Luxury brands have a reputation for elevating traditional retail experiences – from pushing creative boundaries and setting the stage for the next big designer trends, to building vibrant in-store customer experiences with signature white-glove service and exclusive relationships between shoppers and sales representatives.
In recent years, global luxury markets have seen the rise of digital, and with it, the emergence of two new generations – Millennials and Generation Z. Over the next five years, these groups will represent approximately 55 percent of luxury goods buyers and contribute 130 percent of market growth.
Unlike earlier generations, these digitally native shoppers are searching for a different type of white-glove experience – one that allows new ways to connect with brands that reflect their personality, taste and style; with seamless transition between online and offline channels.
To quote Alex Bolen, CEO, Oscar De La Renta:
“To engage with a brand in a uniquely personal way is the ultimate luxury.”
But what does a luxury experience really look like in the digital age?
As Gen Z and Millennial markets begin to mature, luxury firms can no longer rely on brand legacy and reputation to win new business or secure customer loyalty. Slow adoption of digital strategies often leaves retailers struggling to leverage the right data needed to create the personalized digital experiences new-age buyers crave.

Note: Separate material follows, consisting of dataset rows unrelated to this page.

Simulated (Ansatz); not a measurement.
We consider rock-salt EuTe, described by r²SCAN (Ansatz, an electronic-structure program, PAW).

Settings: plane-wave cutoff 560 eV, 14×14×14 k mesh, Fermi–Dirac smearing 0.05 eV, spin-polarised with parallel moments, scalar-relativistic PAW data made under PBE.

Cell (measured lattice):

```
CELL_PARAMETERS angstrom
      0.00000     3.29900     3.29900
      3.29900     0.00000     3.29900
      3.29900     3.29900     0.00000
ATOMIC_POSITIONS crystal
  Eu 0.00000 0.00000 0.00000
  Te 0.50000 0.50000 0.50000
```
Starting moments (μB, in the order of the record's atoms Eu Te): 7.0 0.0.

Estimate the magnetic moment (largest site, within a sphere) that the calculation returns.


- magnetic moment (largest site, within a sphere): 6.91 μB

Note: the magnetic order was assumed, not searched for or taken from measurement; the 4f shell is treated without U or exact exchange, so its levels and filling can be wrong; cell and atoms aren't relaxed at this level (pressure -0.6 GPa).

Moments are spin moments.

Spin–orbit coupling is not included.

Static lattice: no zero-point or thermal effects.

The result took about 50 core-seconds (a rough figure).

Research shows that luxury firms are slower to adopt digital-first strategies, technology, and core data capabilities like personalization engines, customer data platforms (CDPs) and cloud infrastructure. As a result, luxury brands fall behind when offering elevated experiences online, and subsequently miss out on critical cross-channel engagement opportunities.
Designing for the future
Companies are encountering a variety of barriers to developing personalized experiences due to challenges surrounding data sourcing, analysis, and customer experience planning.
Key barriers for digital retail transformation include:
- Limited data: Relying on limited data points may not provide an adequate understanding of a customer’s context to serve a personalized experience.
- Silos in channel efforts: The overall customer experience may be neglected in favor of enhancing communication only in particular channels.
- Underinvestment in data processing and analytic expertise: Personalization requires a strong understanding of data gathered through implicit and explicit efforts and large technology systems to process that data. Companies that are unable to invest in these efforts are challenged to serve personalized experiences.
- Awkward interactions: Poor brand experiences may result from data silos and limited data exposure. For example, targeted programmatic or social media ads are shown to customers who have already purchased advertised products, or personalization elements like shopping cart history, shipping and payment preferences, or favorited items are lost when a person returns to the website.
Legacy brands are also faced with the threat of new luxury retail disruptors, which tout direct-to-consumer or subscription-based business models born in response to growing consumer demand for convenience and customization – a new type of “luxury” shopping experience. To compete, established brands will need to adopt progressive mindsets and incorporate data from multiple sources when designing new experiences -- bridging the gap between the coveted in-store experiences they’re known for, and bringing them online.
A dataful approach
At Publicis Sapient, we take a dataful approach when redefining luxury retail, leveraging qualitative and quantitative data to ground experiences in both intuitive and evidence-based thinking. With years of cross-functional experience and digital transformation expertise, we partner with retail organizations to bring a start-up mindset, agile methodologies, and iterative, data-led experiences to every customer touchpoint.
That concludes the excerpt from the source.